Faster shuffles with batching

Last year, Daniel Lemire and I published a paper where we showed that batched dice rolling can make array shuffles several times faster: [2408.06213] Batched Ranged Random Integer Generation

Our C implementation was generally between 1.5× and 4.5× faster than a non-batched shuffle, depending on the array length and choice of RNG.

Now I’d like to contribute a batched shuffle implementation to the Swift standard library, if that’s something the project would want.

As I’m writing the code, there are a number of design decisions to make that I’d like to get other people’s input on. So I’m wondering where such discussions should take place. Here on this forum, or in a Github issue, or someplace else?

10 Likes

If there’s no change to API or behavior, then the best thing would be to open a PR that people can review and give advice on.

If there’s a behavioral change when used with a seeded RNG, we should talk a bit about how we might mitigate that for any users who need to maintain the current behavior because they are doing things like reproducible simulation or procedural generation.

1 Like

Yes, there would be a change for seeded RNGs.

Here’s an example implementation using 64-bit batches: Example implementation of 64-bit batched shuffle · GitHub

This is not production-ready, but it gets the idea across. There’s the main shuffle method shuffle64, as well as a helper method that handles one batch at a time _partialShuffle64.

The core operation is full-width multiplication of 64-bit values, which is fine for 64-bit systems but I imagine that on some 32-bit systems that might not be particularly fast.

I can draft a 32-bit implementation as well if that would be helpful. It would be mostly similar, just with smaller batches. Though for maximal efficiency it would probably call generator.next() to produce 64 random bits, then split them into a pair of 32-bit words. That way each RNG call would actually cover two (smaller) batches.

2 Likes

Starting with looking at a single 64b implementation would be most useful.

1 Like

I made an updated implementation that’s even faster than before: Example of 64-bit batched shuffle using inline scratch space · GitHub

Each of the following produced a significant speedup:

  • Using assert instead of precondition (I believe they will all be _internalInvariant since they are checking for mistakes in the implementation, and user code can never hit them)
  • Scratch space is now InlineArray instead of Array
  • Scratch space is the correct size for each batch (except possibly the final batch)

Unfortunately, that last change also means there is now a pyramid of doom that I don’t know how to get rid of.

The part which had been open-coded with a comment saying it could be a loop instead, now cannot be a loop because integer generic parameters must be compile-time constants and cannot depend on a loop iteration variable.

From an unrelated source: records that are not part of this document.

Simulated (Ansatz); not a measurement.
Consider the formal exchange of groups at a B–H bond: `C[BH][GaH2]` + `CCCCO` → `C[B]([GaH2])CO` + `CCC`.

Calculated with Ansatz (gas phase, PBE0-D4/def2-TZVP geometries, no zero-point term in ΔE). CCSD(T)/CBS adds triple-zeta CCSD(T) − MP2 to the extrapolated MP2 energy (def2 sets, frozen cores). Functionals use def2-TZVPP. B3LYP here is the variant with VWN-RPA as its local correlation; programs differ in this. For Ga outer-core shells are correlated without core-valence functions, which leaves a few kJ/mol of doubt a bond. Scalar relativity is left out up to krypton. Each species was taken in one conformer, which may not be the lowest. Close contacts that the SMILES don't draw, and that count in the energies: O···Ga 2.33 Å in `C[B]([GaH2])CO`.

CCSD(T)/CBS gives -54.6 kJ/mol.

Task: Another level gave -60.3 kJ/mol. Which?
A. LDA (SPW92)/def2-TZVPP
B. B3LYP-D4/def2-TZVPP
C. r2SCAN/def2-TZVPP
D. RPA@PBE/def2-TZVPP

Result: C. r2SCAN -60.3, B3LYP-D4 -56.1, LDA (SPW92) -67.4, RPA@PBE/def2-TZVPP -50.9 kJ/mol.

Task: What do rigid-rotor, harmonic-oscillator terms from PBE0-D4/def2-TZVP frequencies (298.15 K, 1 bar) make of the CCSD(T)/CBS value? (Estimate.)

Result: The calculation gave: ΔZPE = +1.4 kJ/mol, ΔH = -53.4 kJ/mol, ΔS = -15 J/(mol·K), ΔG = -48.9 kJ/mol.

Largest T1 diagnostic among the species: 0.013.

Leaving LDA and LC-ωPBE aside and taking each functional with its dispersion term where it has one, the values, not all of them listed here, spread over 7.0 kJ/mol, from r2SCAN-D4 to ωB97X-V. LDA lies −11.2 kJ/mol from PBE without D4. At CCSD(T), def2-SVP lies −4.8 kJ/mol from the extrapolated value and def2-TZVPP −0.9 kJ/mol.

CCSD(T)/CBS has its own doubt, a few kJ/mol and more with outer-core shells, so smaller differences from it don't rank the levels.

I also tried having the helper method declare its own scratch-space, but that was noticeably slower than taking it as an inout parameter.

1 Like

Okay, after trying far too many different approaches, I found a way to simplify the implementation and eliminate the helper function: Example of 64-bit batched shuffle with no helper function · GitHub

Here are some preliminary benchmarks from my M3 MBA, first using the system random number generator (slow), and then using a PCG generator (fast):

Shuffle benchmarks

In both cases the batched shuffle is significantly faster than the unbatched shuffle.

I’m actually kind of surprised that the speedup is so large with PCG, and it’s making me question whether I wrote the benchmarks correctly. At least with SystemRNG the graph shows inflections where the batch size changes at 512, 2k, 16k, and 512k, so that’s reassuring.

3 Likes

I think PCG is one of the slower* generators out of the modern small fast PRNGs. Does it get any better if you use Xoshiro256++?

Mind you, if I read the paper right then the speedup seems plausible.

* Slow is relative, it's still very, very fast.

All right I ran the benchmarks with Xoshiro256++ and as you say it’s a little faster than PCG, though the batched version is about the same so the speedup is slightly smaller.

I also tried a custom RNG that uses arc4random_buf to generate randomness in blocks of 2KB, thus amortizing the overhead of the system call, and vends it out as 256 UInt64 values. The results for small sizes are meaningless, but at large sizes the performance is more in line with what I expect for a fast generator. Batching still has a significant benefit, but not as large as I’m seeing with PCG and Xoshiro.

More shuffle benchmarks


Basically, I’d expect a blue curve like in the ArcBuf 256 graph for all the fast generators, and I’m not sure why PCG and Xoshiro have a noticeably larger speedup than that.

If someone else is able to benchmark this batched shuffle implementation I’d love to see if they get similar results.

1 Like

IIUC PCG is an LCG with an extra whitening step at the end, so I imagine it just has a lot of linear data dependencies. Xoshiro is less linear and computes its result before permuting its state, so it should have less dependencies. I know there's a SIMD version of Xoshiro256+, but I think that needed to be hand-rolled. Does compiling with -Xcc -march=x86-64-v3 help?

1 Like

On a hunch I decided to try “normal unbatched shuffle, but collect the dice rolls and perform the swaps in batches of 6”.

With the system RNG, it took exactly the same amount of time as the standard shuffle.

With the xoshiro RNG, it took exactly the same amount of time as the standard shuffle.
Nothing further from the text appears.